Confession: some days, I spend more time watching beauty product reviews on YouTube than I do reading. And I read a lot. I love these reviews. I love these reviewers. I’ll watch 12 minutes of The BEST Face Sunscreens for this Summer! by Hyram. When Samantha Ravndahl posted a review of Selena Gomez’s new makeup line, I clicked. When Vogue posted Alexandra Ocasio-Cortez sharing her skincare and red lip beauty routine, I just about lost my mind.
As she walks her audience through her routine, she holds each product up to the camera (She and I use the same tinted moisturizer, by the way, and we both love Glossier’s Cloud Paint! I bet if we met, we would totally be best friends.) and muses on feminism, the power of femininity, the pink tax. “The pink tax isn’t just about money,” she says. “It’s also about time.” And, “Studies show that women who go to work in a full face of makeup make more money.” It’s an excellent video; she covers a lot of ground. I watched in a fit of feminist enthusiasm. I wanted to shout, “Yaya!” right there on my couch. But I didn’t. Because that would be ridiculous.
I was in the midst of this feminist reverie when she said: “If waking up in the morning and doing your makeup gives you life, then that is amazing, and you should do it.”
This is very much the party line of what I’ll call YouTube feminism. (Obviously, that’s painting with a broad brush, there are lots of ways to be a and far too many corners of the YouTube landscape to have one point of view. Forgive my shorthand. I think it’s pithy.) YouTube beauty gurus, for the most part, talk about skin care as self care, and about beauty as self-expression and empowerment. As they do this, they’re showing you new products to buy. They do this, because they are paid to. Whether it’s a paid endorsement, an affiliate link that gives them a commission, or simply having received hundreds of dollars worth of free product, they are paid. It’s sales. I have no problem with a little healthy capitalism, but it’s important to recognize that, first and foremost, these product reviews are a sales pitch. Self care, self-expression, empowerment: that’s what they’re selling. They’re selling confidence. Mental health in a bottle. A jar of hope.
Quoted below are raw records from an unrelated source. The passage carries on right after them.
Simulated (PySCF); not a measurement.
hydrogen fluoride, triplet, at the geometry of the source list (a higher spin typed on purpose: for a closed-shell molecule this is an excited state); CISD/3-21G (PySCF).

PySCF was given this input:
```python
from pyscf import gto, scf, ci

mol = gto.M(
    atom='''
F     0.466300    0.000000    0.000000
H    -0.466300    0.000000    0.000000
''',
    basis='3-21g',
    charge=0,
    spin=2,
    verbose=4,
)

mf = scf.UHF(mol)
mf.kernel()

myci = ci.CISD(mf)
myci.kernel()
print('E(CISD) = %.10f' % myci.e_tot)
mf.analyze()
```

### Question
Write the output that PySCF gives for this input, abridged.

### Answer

Ooooh— How to make your eyes look like eyes. Tell me more. (Yikes.)
Where advertisements once relied on shaming language, now they encourage women to let their true selves shine though. Putting on makeup can give you life. Language is powerful. This is a powerful shift, and a positive one. Encouraging women to confident instead of ashamed can only be a positive change for our culture, but that doesn’t mean it’s not marketing. In response to that marketing, we spend money on products that are essentially the same ones being sold to our mothers and our grandmothers. We apply concealer, foundation, blush, eyeshadow. The works. The trends change, but the result is still that we spend money on products and time in front of the mirror. We spend, spend, spend.
I put the makeup on, and yes: I feel awesome. I feel so good, so pretty, like: I’m really into myself. I get a boost. But the boost I’m getting comes from having made myself look more like society thinks I, as a woman, should look. After all, aren’t the ‘true selves’ we’re trying to reveal always just a little bit prettier/younger/shinier? High cheek bones, pink cheeks, bright eyes, long lashes. These are standards I did not set for myself. This is society. I have been fed the message that I should look a certain way and be a certain way, and I will eagerly— enthusiastically, even— go to the same patriarchal machine that fed me that message in order to purchase a solution.
Part of me loves the simplicity of YouTube feminism. If it makes you feel good, if it gives you life, do it. Even AOC approves. But if we’re giving ourselves a boost by making ourselves look the way society says we should look, what then? I’m not going to stop putting on makeup, but the cognitive dissonance persists. So I watch the product reviews. I buy the stuff. I apply toner, serum, moisturizer, eye cream, SPF. Concealer, tinted moisturizer, blush, mascara, brow gel. Maybe some eyeshadow. And I feel pretty. And I feel like a sucker.